A former GPB Capital Holdings managing director pleaded guilty to a single count of wire fraud in connection with an alleged $1.8 billion Ponzi-like scheme that U.S. prosecutors say defrauded thousands of investors.
Jeffrey Lash admitted at a hearing Tuesday to transferring $1,053,000 to GPB founder and ex-CEO David Gentile in 2016 to help dupe potential investors into thinking the money was portfolio revenue.
GPB holdings was the primary owner of Prime Automotive Group until 2021.
Lash, 54, of Naples, Fla., was charged in 2021 along with Gentile and another executive who the U.S. said used the funds to cover shortfalls and enrich themselves instead of securing returns for their customers.

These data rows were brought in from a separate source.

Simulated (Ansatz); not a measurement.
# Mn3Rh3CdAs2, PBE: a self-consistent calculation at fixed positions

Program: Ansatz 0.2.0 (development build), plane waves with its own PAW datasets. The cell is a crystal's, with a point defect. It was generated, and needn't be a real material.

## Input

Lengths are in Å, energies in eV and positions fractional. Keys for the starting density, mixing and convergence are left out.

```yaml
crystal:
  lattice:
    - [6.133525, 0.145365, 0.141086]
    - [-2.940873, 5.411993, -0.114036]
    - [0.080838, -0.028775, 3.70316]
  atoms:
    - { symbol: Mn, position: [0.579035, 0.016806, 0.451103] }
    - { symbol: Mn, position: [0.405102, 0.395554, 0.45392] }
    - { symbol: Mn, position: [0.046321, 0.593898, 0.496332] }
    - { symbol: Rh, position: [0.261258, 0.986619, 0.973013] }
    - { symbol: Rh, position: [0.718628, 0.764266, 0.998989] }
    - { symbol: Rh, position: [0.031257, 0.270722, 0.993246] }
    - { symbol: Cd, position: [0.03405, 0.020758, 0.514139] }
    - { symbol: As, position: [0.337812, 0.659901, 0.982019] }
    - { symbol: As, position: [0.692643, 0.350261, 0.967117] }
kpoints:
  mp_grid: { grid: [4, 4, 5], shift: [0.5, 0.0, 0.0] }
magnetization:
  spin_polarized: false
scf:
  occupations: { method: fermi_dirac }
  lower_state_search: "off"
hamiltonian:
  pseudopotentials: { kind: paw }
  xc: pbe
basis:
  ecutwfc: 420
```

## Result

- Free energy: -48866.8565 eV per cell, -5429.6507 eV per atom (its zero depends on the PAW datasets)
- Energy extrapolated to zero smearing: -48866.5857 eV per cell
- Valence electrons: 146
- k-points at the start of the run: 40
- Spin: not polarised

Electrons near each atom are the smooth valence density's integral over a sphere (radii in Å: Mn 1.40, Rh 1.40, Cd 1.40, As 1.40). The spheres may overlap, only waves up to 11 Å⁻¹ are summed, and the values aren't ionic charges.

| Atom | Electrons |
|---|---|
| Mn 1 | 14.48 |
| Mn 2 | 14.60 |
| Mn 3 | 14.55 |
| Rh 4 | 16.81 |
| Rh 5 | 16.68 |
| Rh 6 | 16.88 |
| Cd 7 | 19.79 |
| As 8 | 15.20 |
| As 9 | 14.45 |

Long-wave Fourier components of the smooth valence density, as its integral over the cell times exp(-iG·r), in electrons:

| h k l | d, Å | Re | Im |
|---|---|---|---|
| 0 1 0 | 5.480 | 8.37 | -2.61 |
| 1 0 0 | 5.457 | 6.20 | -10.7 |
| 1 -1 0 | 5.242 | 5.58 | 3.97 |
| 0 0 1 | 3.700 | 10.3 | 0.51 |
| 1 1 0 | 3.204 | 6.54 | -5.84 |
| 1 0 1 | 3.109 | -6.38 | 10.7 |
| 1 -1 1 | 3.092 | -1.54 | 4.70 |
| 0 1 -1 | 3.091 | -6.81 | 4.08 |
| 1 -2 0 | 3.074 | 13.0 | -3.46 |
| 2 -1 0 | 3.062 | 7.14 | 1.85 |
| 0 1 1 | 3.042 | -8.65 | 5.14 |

Some 17,000 investors were affected, about 4,000 of them seniors, according to a related complaint by the U.S. Securities and Exchange Commission. If the allegations bear out, it would be one of the largest such schemes to target individual investors since the massive frauds of Bernard Madoff and Robert Allen Stanford came to light.
GPB sold Prime Automotive Group to Group 1 Automotive Inc. in the wake of these allegations and the filing of numerous lawsuits against the firm, the former CEO and two related companies and associates alleging securities fraud. The megadeal at the time was one of the largest dealership transactions in history.